Friday, February 6, 2009

7:35 de la Mañana



Around 3 in the morning, I climb down from my column and go into Buñuel's cold coffee and day-old pastry shop and order my favorite drink, the Mi Ultimo Suspiro. Playing on a forever loop in the background is "7:35 de la Mañana," a 2004 Oscar-nominated live action short from Spain. I do not know why.

I wait in line, surrounded by a clientele that communicate with each other by holding up cue cards. They frighten me with their petit bourgeois small talk sameness and their matching purses. I am depressed. My donkeys have died while I was playing piano at a jazz bar; all the women around me have thicker beards than I do. I will speak about this to Freud the next time he blows cigar smoke in my face.

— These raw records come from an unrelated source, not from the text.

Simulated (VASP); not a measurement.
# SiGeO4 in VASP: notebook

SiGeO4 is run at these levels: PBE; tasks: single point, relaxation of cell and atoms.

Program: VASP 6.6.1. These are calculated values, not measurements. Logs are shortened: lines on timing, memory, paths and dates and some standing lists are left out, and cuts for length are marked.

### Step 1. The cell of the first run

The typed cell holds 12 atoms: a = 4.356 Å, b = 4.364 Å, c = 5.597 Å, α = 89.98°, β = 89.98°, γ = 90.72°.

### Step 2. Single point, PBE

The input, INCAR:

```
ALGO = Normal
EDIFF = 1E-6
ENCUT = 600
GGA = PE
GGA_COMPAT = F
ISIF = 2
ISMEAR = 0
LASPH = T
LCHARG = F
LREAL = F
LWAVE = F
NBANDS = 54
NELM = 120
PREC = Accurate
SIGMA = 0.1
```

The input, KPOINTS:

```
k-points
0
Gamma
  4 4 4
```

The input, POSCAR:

Yesterday, a man dressed as a nun and riding a bicycle cut in line and told me my Andalusian dog was peeing into the morning coffee. I laughed to camera. He handed me an invitation. It was to a party hosted by The Devil, who would steal my soul using a set of pliers after first boring me to death with simple magic tricks involving balloons. I would then be driven to a disco; I should refuse for he is a lousy dancer and a mean drunk. I looked at the invitation. The party was yesterday. My soul remained safe, although I would have enjoyed seeing the balloon tricks.

I order a latte and sing in front of a surprised woman who pulls out a razor blade and threatens to strike me with it 400 times. She asks me whether my name is Jules or Jim. I tell her she is confusing French New Wave with surrealism and avant-garde movie making. She tells me never to fall asleep watching Turner Movie Classics again.